Anthropocene is the proposed descriptor for the geological era following the Holocene. It became widely known in 2002, when Paul J. Crutzen’s introduced the term in his Nature article. The Anthropocene highlights the irreversible impact of anthropogenic action that has influenced planetary ecological processes and has taken a geological scale. It also contents the still dominant notion that humans are subject to unpredictable and rampant natural forces. Although the new epoch’s official geological reception is still in process, the idea of the Anthropocene has seeped into public knowledge from closed scientific and artistic discourses. It has become an umbrella term, compiling human’s environment-transforming activities, including global warming, environmental pollution, species extinction, deforestation, overpopulation, etc. When the epoch began is just as widely contested, as the answers brought to how we can survive it. Some identify its beginning to the inception of agriculture, the invention of the industrial revolution’s stream machine, the discovery of America, or the introduction of nuclear power.

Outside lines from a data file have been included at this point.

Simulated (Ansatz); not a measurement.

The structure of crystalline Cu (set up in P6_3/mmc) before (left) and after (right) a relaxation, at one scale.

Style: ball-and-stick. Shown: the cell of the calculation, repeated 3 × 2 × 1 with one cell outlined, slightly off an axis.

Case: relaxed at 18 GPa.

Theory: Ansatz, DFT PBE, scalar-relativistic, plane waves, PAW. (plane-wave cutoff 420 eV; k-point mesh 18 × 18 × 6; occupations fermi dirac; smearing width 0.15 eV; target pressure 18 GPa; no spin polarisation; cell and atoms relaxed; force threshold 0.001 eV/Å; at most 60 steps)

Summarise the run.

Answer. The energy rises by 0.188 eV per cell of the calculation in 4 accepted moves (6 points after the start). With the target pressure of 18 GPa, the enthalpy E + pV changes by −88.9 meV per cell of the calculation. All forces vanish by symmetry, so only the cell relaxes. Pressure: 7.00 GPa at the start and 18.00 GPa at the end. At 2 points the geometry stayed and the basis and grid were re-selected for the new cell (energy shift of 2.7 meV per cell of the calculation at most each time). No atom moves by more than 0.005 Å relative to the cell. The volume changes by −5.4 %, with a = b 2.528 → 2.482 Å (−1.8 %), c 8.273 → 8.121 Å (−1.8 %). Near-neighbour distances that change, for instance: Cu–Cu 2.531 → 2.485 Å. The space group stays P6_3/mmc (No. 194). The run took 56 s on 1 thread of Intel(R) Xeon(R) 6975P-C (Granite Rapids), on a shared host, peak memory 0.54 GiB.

While optimist geoengineers would overcome the challenges of the Anthropocene with technological innovation, their critics have responded with the need for structural, socio-political change. The latter group has coined the epoch Capitalocene, identifying global capitalism’s expansion and its self-destructive tendencies responsible for the current state of crisis. They hold the monetization of environmental, their exploitation as resources, the destructive force of externalities, as well as the intentional ignorance of ecological realities and boundaries against the capitalist system. Proponents of Capitalocene also problematize whether the human species can be seen as a single entity and thus collectively be held responsible for planetary environmental destruction, given historical inequalities (Horváth, Süveges and Zilahi, 2019).